Bolton to Erdogan: Hands off the Kurds. Just a first step, we hope.

We have second thoughts about the headline over this editorial because we are not certain that there were any reasoned first thoughts on Syria to begin with. We refer to President Trump’s senseless announcement last month that the US would pull its 2,000 troops out of Syria within 30 days.

Be they first or second, the thoughts that National Security Adviser John Bolton is now giving voice to are most welcome. He has told Turkey that the US will not leave Syria unless Turkey guarantees that it will not destroy America’s Kurdish allies who provided substantial help to US forces in defeating ISIS.

Needless to say, the Turks did not take kindly to Bolton’s message.  No matter. Turkey got the message: The US is not leaving the Kurds to Turkey’s tender mercies. It seems that Bolton has backed Turkey into a corner: Turkey can attack the Kurds only at risk of engaging militarily with the US. It seems that Bolton has also backed the US into a corner: The US cannot leave Syria if Turkey carries through on its threats against the Kurds.

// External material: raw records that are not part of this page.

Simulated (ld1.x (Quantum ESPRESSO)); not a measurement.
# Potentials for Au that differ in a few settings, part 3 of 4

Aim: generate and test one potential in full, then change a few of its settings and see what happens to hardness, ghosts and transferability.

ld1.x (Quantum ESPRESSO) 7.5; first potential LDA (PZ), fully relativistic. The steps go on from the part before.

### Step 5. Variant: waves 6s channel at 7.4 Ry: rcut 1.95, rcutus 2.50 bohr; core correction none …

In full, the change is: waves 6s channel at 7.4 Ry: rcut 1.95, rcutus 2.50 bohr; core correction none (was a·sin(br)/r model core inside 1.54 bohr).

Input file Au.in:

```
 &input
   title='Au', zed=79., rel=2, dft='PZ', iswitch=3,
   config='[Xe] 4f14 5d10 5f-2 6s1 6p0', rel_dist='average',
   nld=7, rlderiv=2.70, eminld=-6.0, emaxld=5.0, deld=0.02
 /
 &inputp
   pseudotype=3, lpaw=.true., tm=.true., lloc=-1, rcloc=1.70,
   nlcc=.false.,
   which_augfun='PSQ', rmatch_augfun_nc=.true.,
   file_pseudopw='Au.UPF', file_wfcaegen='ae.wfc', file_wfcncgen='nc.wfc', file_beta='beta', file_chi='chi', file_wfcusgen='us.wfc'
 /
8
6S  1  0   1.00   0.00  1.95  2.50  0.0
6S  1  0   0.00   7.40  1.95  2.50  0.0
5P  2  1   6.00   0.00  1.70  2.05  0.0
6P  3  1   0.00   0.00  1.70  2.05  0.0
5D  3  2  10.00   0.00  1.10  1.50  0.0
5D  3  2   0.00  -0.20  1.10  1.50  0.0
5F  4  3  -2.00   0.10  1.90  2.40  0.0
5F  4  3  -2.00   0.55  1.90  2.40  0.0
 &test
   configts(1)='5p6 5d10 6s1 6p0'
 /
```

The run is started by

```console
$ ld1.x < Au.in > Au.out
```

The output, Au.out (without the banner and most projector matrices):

We hope that Bolton and Trump have gotten the message that to pull US troops out of Syria at this juncture would only increase the danger of war. War in the Middle East complicates matters for the US, always diplomatically and often militarily.

That is why we hope that Bolton will also tell Hezbollah and Iran that the US will not leave Syria unless they halt their anti-Israel arms build-up inside Syria; and will tell the regime of Bashar Assad that the US will not leave Syria unless Assad stops attacking civilians and Syrian rebels with bunker-buster bombs, weapons of mass destruction and other ordnance; and will tell Russia that the US will not leave Syria until Russia stops abetting the presence of Iran in Syria.

Of course, all of these enemies of freedom in Syria — Hezbollah, Iran, Syria and Russia — will not currently agree to any such conditions. Which is exactly why the US should not leave Syria. We hope that at a minimum Bolton’s hard line with Turkey will give pause to the others, and at a maximum will signal a reversal of Trump’s decision to withdraw from Syria.

Think about it: The US lost more than 50,000 soldiers in Vietnam. The US now has 14,000 troops in Afghanistan and some 4,000 troops still in Iraq (down from a height of some 166,000). Yet, with only 2,000 troops in Syria, the US has gotten the most bang for its military buck, so to speak. These 2,000 American troops have facilitated the nearly complete defeat of ISIS, have discouraged Hezbollah and Iran from dire attacks on Israel, have kept Russia in check and have limited Syria’s reconquest of the territory that once formed the Syrian state.

That is the military efficiency  that is always aspired to but not always achieved. Not to mention the critical criterion of the casualty rate. It is lower among this small number of American troops in Syria than in the much larger contingents in the other spheres of conflict listed above.

Bolton: Keep speaking up! Keep the American troops in Syria until Turkey leaves the Kurds alone, until Iran is completely out of Syria, until Bashar Assad is overthrown, until Hezbollah is defanged and Russia is no longer interested. It’s all possible with the continued presence of these 2,000 troops . . . and, of course, with Israel’s military might next door.